What advantage, I recently asked a trilingual writer, could you possibly find in using such an improvised, confusing, irregular patchwork of a language as English? She replied that this very improvisation, irregularity, and even confusion comes from the vast freedom of expression (and of invention of new expressions) that English offers over other European tongues. This goes even more so for American English, the variant with whose combination of carefully shaded nuances and smashing colloquialisms David Foster Wallace so dazzled his readers. Like many writers, Wallace also taught writing, but those of us not lucky enough to receive his direct instruction can still behold his teaching materials, archived online at the University of Texas at Austin’s Harry Ransom Center.

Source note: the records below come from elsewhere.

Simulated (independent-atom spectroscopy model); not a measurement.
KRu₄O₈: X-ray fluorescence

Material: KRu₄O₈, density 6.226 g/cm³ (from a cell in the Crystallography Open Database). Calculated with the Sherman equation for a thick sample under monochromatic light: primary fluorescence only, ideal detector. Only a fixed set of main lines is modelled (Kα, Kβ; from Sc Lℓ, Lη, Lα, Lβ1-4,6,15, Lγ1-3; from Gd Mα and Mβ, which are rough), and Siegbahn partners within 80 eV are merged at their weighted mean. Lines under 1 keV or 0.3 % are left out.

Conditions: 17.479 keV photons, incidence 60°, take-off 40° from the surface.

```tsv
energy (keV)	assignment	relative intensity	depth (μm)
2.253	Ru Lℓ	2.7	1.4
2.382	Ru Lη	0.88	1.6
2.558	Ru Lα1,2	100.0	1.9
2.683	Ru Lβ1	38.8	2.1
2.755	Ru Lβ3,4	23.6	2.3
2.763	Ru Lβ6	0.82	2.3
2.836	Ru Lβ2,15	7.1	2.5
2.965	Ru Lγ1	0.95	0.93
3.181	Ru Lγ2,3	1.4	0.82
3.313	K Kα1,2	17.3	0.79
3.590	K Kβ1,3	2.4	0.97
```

See, for instance, Wallace’s handout on five common usage mistakes, from his Fall 2002 section of English 183A at Pomona College (an advanced fiction writing class, taught last Spring by Jonathan Lethem). “The preposition towards is British usage; the US spelling is toward.” Fair enough. “And is a conjunction; so is so,” he continues. “Except in dialogue between particular kinds of characters, you never need both conjunctions.” Handy to know! Then, things get more technical: “For a compound sentence to require a comma plus a conjunction, both its constituent clauses must be independent.” As Wallace goes deeper, I feel even more sympathy for those who learn English as a second language, as I did when I read “Tense Present,” his Harper’s review of Bryan A. Garner’s A Dictionary of Modern American Usage. If the hardcore grammar talk tires you, feel free to peruse the Ransom Center’s other artifacts of Wallace’s time in the classroom—which we covered in a post last week—such as his syllabus for English 102: Literary Analysis, his guidelines for papers, and the marginalia in his copy of Carrie.
Related Content:
30 Free Essays & Stories by David Foster Wallace on the Web
David Foster Wallace: The Big, Uncut Interview (2003)
David Foster Wallace’s 1994 Syllabus
Colin Marshall hosts and produces Notebook on Cities and Culture and writes essays on literature, film, cities, Asia, and aesthetics. He’s at work on a book about Los Angeles, A Los Angeles Primer. Follow him on Twitter at @colinmarshall.
I like how he thinks “backwards” and “afterwards” are prepositions. Some grammar genius he was. And anyone who was bamboozled by his ridiculous Harper’s piece should read this: http://www.languagehat.com/archives/000510.php
I love this DFW piece but you can’t read the original, or print or download in readable form, unless you purchase a digital copy from the Harry Ransom Center at The University of Texas. The copy you have posted is not really legible, right. I have wanted to share this with my writer’s group. Archival Collections are like this, making a business of their stewardship of original materials like Wallace’s work.
No need to feel pity for those for who English is a second language,we’re in most cases a lot better acquainted with the English grammar than most of the native speakers.For example,none of the things listed above in DFW’s handout are a surprise to me,but they would definitely be for 99% of my native speaker colleagues here in Australia
Depending upon their placement, Steve, afterward and backward are prepositions.
The english language as spoken by the experts: get that cake off of the shelf.
The pianist no longer performed or played live: he/she concertized. I have read and heard this last weekend.
And the other recent classic: two full stops, one on top of the other, are not a full colon, they are two full stops, so the next word starts with a capital letter, even if it isn’t a Name.
There are many errors in otherwise literate websites because people either don’t proofread before hitting “Enter” or they put too much faith in spellcheck types of software that don’t draw attention to misspellings that result in legitimate words.
To Linda Wilson: If you click on the image of the page, it will bring up a larger copy. Still not legible enough? Ctrl+A/Copy, then paste into a Word document which you can then resize to make it quite legible. Try it, you’ll like it!
Like this article! But I quibble with the statement that “this very improvisation, irregularity, and even confusion comes from the vast freedom of expression (and of invention of new expressions) that English offers over other European tongues.” I would say it the other way round: the vast freedom of expression that English offers is in fact greatly fostered by this very “improvisation, irregularity, and even confusion” of modern English.
“Factoid” means a false fact, a non-fact masquerading as a fact, as an android is a human-looking non-human. It’s rarely used correctly (unfortunate since the world is full of factoids) but disappointing that DFW also misused this, and it’s pretty amusing for him to commit such a middle-brow mistake while preaching good language use.
DFW’s comment about punctuation in compound sentences is confused: a compound sentence always consists of two independent clauses, by definition.
American spelling is incorrect
Only a non-native speaker would produce such a trainwreck as ‘No need to feel pit for those for who [sic] English is a second language’. But go on. Please tell us how superior you are to the native speakers of Australia…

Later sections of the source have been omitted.